I've been running a series of load tests on a dedicated DB SAN from a pre-production cluster (Dell R710 connecting to a dedicated RAID10 SAN over 2 gigabit ethernet connections), and I'm not sure if I'm correctly interpreting the data.
For reference, here's the raw data.
Test 1
sqlio v1.5.SG
using system counter for latency timings, 2727587 counts per second
parameter file used: paramD100.txt
file d:\tmp\testfile.dat with 2 threads (0-1) using mask 0x0 (0)
2 threads reading for 120 secs from file d:\tmp\testfile.dat
using 64KB random IOs
enabling multiple I/Os per thread with 2 outstanding
buffering set to use hardware disk cache (but not file cache)
using specified size: 20480 MB for file: d:\tmp\testfile.dat
initialization done
CUMULATIVE DATA:
throughput metrics:
IOs/sec: 372.12
MBs/sec: 23.25
latency metrics:
Min_Latency(ms): 1
Avg_Latency(ms): 10
Max_Latency(ms): 159
Test 2
sqlio v1.5.SG
using system counter for latency timings, 2727587 counts per second
parameter file used: paramD100.txt
file d:\tmp\testfile.dat with 2 threads (0-1) using mask 0x0 (0)
2 threads reading for 120 secs from file d:\tmp\testfile.dat
using 64KB random IOs
enabling multiple I/Os per thread with 2 outstanding
buffering set to use hardware disk cache (but not file cache)

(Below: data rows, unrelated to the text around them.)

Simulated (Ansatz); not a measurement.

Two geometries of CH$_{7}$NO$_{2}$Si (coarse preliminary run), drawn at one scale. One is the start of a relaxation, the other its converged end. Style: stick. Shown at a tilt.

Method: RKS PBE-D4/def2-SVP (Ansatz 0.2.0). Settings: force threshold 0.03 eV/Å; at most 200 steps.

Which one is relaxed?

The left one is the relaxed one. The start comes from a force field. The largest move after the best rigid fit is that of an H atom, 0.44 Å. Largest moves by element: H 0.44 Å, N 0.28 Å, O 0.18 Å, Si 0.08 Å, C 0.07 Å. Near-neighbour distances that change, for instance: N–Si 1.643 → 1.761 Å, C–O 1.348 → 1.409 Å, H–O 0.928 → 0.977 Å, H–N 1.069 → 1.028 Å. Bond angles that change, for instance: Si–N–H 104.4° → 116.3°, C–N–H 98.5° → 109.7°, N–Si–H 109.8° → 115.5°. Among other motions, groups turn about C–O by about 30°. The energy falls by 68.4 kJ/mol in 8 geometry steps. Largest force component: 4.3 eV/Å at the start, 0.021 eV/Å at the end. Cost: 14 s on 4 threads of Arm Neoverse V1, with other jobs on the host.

using specified size: 20480 MB for file: d:\tmp\testfile.dat
initialization done
CUMULATIVE DATA:
throughput metrics:
IOs/sec: 358.26
MBs/sec: 22.39
latency metrics:
Min_Latency(ms): 1
Avg_Latency(ms): 10
Max_Latency(ms): 169
In order to reduce the difference between test results, these tests were run at 11:30am on 2 consecutive days.
Given this load pattern, should I be expecting as low a MBPS throughput as I'm getting, or am I interpreting this correctly and believe that there's either an issue with the network or the SAN (or the whole lot)?
Thanks.
Update #1
To give specifics, the setup is as follows.
Production DB cluster
Dell R710, with 2 x Broadcom 5709's (iSCSI and TOE offload capable, using Dell's Multipathing IO software). And yes, I've seen the 'Broadcom - die mutha' post :S
Switch
2 Juniper EX4200-48T's acting as a single virtual switch
One connection from each Broadcom NIC on each Cluster connects to one switch And there are 2 Gigabit connections from each Switch to the SAN.
SAN
Dell EqualLogic PS6000E iSCSI SAN, packed out with 16 (14 + 2 hotspare) 2tb 7200rpm drives
As far as I know, and from how I think this should work, we should theoretically be getting 200mbps, which as you can see, we're not.
Update 2
To give a bit more context, here's a graph showing the average mbps for 4 separate runs.
For reference, the Y axis is MBPS, and the X axis is the IO type (random or sequential), Pending IO's and the operation (read vs write).
Images disabled, so here's a link - Graph showing average results for 4 SQLIO runs
There are 2 things concerning me here -
- Firstly, the random read throughput is lower than I'd have expected
- And secondly, random write IO's plateau out at 110mbps, whereas this suggests the array should be capable of more than that.
Is this a roughly expected pattern for this type of setup? And is there anything else that looks out of place or wrong here?
No, you're right, that's not great at all - you don't mention the layout of the SAN but given it's R10 then you'd imagine a worst case scenario of a minimum of 4 x cheapo SATA disks over one of those 1Gbps links (I doubt both will be utilised at the same time due to MAC consistency), even then I'd expect at least double the random read MBps you're seeing, and that's worst case. There's something wrong.
Since you don't mention what the SAN is, I'm going to assume it's generic iSCSI.
What kind of disks are in it ? What speeds ? What cache, if any, is present on the RAID-10 ?
I agree that 22MB/sec is horribly slow, but if it's just 4 SATA disks in RAID-10, the 350-odd IOPS would be about right.
In your dreams. when doing not random IO, where msot time is spend jumping from sector to sector. But with random io and few slow end user discs that sounds about right - welcome to a worls where you get around 300 IOPS for a pair of diskcs, and a SSD gives you 60.000. Now maybe you understand that SSD kiklkl a SAN for random IO, and the MB/S number that end users love osm uch has no relevance for database storage backends.
You also sabotage is:
Ok, given that SATA NCQ (Native Command Queueing) intelligently reorders up to 32 pending requests in teh disc, sending on only 2 at the same time is suboptimal. You get 2x2 = 4 outstanding, but can handle 32 per disc.
Taht said, at the end you need (a) faster discs (b) more of them to get higher IOPS. Or a decent second level cache (Adaptec raid controlelrs can use SSD as read & write cache).